Those of you who follow my blog can say that I am boring, but I can't help it - somehow GPU memory allocation became my thing, rather than shaders and effects, like most graphics programmers do. Some time ago I've written an article "Vulkan Memory Types on PC and How to Use Them" explaining what memory heaps and types are available on various types of PC GPUs, as visible through Vulkan API. This article is a Direct3D 12 equivalent, in a way.
With expressing memory types as they exist in hardware, D3D12 differs greatly from Vulkan. Vulkan defines a 2-level hierarchy of memory "heaps" and "types". A heap represents a physical piece of memory of a certain size, while a type is a "view" of a specific heap with certain properties, like cached versus uncached. This gives a great flexibility in how different GPUs can express their memory, which makes it hard for the developer to ensure he selects the optimal one on any kind of GPU. Direct3D 12 offers a fixed set of memory types. When creating a buffer or a texture, it usually means selecting one of the 3 standard "heap types":
D3D12_HEAP_TYPE_DEFAULT is intended for resources that are directly and frequently accessed by the GPU, so all render-target, depth-stencil textures, other textures, vertex and index buffers used for rendering etc. go there. It typically ends up in the memory of the graphics card.
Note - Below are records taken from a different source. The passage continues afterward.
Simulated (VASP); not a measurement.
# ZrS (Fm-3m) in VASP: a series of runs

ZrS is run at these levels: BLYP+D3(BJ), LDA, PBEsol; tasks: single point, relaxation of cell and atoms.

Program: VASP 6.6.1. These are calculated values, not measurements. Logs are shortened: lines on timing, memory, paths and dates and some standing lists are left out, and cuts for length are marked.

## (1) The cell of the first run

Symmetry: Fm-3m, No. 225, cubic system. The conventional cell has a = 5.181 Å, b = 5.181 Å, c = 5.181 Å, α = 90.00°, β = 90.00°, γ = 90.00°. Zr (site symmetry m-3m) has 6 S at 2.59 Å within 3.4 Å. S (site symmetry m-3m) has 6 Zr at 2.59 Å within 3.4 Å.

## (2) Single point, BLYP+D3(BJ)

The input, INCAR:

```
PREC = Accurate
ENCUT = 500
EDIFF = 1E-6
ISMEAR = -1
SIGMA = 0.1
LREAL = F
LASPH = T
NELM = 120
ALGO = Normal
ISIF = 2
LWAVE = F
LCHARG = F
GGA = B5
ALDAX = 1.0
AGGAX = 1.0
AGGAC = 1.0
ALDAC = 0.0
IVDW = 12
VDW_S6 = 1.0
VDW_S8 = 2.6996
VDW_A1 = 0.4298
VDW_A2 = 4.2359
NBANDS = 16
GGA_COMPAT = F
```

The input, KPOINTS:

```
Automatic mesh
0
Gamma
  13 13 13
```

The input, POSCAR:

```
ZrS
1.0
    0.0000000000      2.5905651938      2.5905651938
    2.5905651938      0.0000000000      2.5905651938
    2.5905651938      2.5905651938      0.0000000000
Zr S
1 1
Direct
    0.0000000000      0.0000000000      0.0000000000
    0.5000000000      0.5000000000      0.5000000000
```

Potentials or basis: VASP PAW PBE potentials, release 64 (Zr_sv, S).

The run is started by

D3D12_HEAP_TYPE_UPLOAD represents a memory that we can
Map and fill in from the CPU and then copy or directly read on the GPU. It must be created and stay in
D3D12_RESOURCE_STATE_GENERIC_READ. It ends up in system RAM and is uncached but write-combined, which means it should only be written, never read.
D3D12_HEAP_TYPE_READBACK represents the least frequently used type of memory that the GPU can write or copy to, while the CPU can
Map and read. It must be created in
D3D12_RESOURCE_STATE_COPY_DEST. It ends up in system RAM and is cached, which means random access from our CPU code is fine for it.
So far, so good... D3D12 seems to simplify things compared to Vulkan. You can stop here and still develop a decent graphics program, but if you make a game with an open world and want to stream your content in runtime, so you need to check what memory budget is available to your app, or you want to take advantage of integrated graphics where memory is unified, you will find out that things are not that simple in this API. There are 4 different ways that D3D12 calls various memory types and they are not so obvious when we compare systems with discrete versus integrated graphics. The goal of this article is to explain and untangle all this complexity.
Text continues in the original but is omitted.